Analysis: The deduction claimed by a selling dealer under section 4(2)(a)(v) depended on the furnishing of a true declaration in the prescribed form by the purchasing registered dealer. The statutory scheme of the Act was not limited to levy alone but extended to collection and recovery of tax, and the rule-making power under section 71(1), read with section 71(2)(b) and the residuary clause in section 71(2)(s), was wide enough to prescribe the form, authority, manner, time, and conditions for issue of declaration forms. The impugned rule operated as a safeguard against evasion and did not take away any express right conferred by the Act. The Court held that the selling dealer's entitlement to deduction was conditional and that, where the ST-1 form was unavailable for reasons attributable to the purchasing dealer's default, the tax could not be denied to the State.

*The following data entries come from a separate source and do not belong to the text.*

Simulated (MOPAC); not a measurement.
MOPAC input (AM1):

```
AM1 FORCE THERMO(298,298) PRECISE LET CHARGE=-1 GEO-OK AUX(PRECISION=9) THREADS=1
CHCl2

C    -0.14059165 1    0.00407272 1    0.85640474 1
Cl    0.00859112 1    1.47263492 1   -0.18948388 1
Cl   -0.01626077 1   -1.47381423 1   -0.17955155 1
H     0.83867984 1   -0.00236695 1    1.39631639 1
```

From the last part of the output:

Conclusion: The rule and the amended proviso were upheld as intra vires the Act, and the challenge to their validity failed.
Final Conclusion: The statutory scheme allowing deduction on sales to registered dealers was held to be conditional upon production of the prescribed declaration form, and the rule-making provisions were construed broadly to permit safeguards for recovery and prevention of tax evasion.
Ratio Decidendi: Where the parent taxing statute empowers rules to be made for carrying out its purposes, the rule-making authority may prescribe reasonable procedural safeguards and conditions for availing a deduction, including measures to prevent tax evasion, so long as the rules do not contradict an express prohibition in the Act.